PlanetSquires Forums

Support Forums => General Board => Topic started by: Paul Squires on January 09, 2010, 04:28:54 PM

Title: PARSE$ versus PARSE
Post by: Paul Squires on January 09, 2010, 04:28:54 PM
I always knew that the PARSE$ statement was slow on large strings when you tried to iterate it in a for/next loop, but I am about to share with you just how dramatic it is.

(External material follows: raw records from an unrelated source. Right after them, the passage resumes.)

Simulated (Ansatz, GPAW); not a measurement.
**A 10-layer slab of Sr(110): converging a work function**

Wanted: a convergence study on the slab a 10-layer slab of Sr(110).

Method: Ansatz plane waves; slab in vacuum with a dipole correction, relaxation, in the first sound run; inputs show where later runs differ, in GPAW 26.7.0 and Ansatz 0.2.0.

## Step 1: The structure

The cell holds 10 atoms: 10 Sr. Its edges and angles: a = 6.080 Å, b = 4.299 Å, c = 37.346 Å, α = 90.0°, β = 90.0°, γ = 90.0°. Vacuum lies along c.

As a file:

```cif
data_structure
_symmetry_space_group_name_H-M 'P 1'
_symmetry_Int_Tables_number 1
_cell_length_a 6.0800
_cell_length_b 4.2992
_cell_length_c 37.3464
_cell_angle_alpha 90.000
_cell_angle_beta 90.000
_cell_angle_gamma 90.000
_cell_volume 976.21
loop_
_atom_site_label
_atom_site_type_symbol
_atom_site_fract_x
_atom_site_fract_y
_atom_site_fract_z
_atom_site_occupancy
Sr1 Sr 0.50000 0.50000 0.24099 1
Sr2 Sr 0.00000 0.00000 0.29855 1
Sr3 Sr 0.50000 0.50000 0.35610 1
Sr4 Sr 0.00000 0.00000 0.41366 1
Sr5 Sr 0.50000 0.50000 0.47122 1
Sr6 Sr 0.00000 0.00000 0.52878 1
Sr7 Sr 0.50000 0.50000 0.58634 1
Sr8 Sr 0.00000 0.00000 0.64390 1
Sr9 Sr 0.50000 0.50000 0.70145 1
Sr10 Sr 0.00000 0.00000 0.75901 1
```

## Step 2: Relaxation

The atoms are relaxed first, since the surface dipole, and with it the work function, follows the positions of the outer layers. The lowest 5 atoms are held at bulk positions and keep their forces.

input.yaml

In the code editor for FireFly that I wrote, you can paste multiple lines of text into the text editor (as you would expect to do in a text editor). Here is the kind of code that I was using:


   ' add each $CrLf segment (if any)
   pLineNew = JellyEdit_pLine( ed, @pLine.nLineNum )
   For x = 1 To nCount + 1
     
      st = Parse$( sLine, $CrLf, x )
     
      '  Update our memory structure to hold the new text
      MemString @pLineNew.pText, st
     
      pLineNew = JellyEdit_pLine( ed, @pLine.nLineNum + x )
      If x > 1 Then
         Incr @ed.yCaret
         @ed.fRefresh = %TRUE
      End If
         
   Next



Works perfectly for a few hundreds of lines of text... but I just had to copy/paste about 32,000 lines of text from Jose's TypeLib Browser for a pretty large OCX control.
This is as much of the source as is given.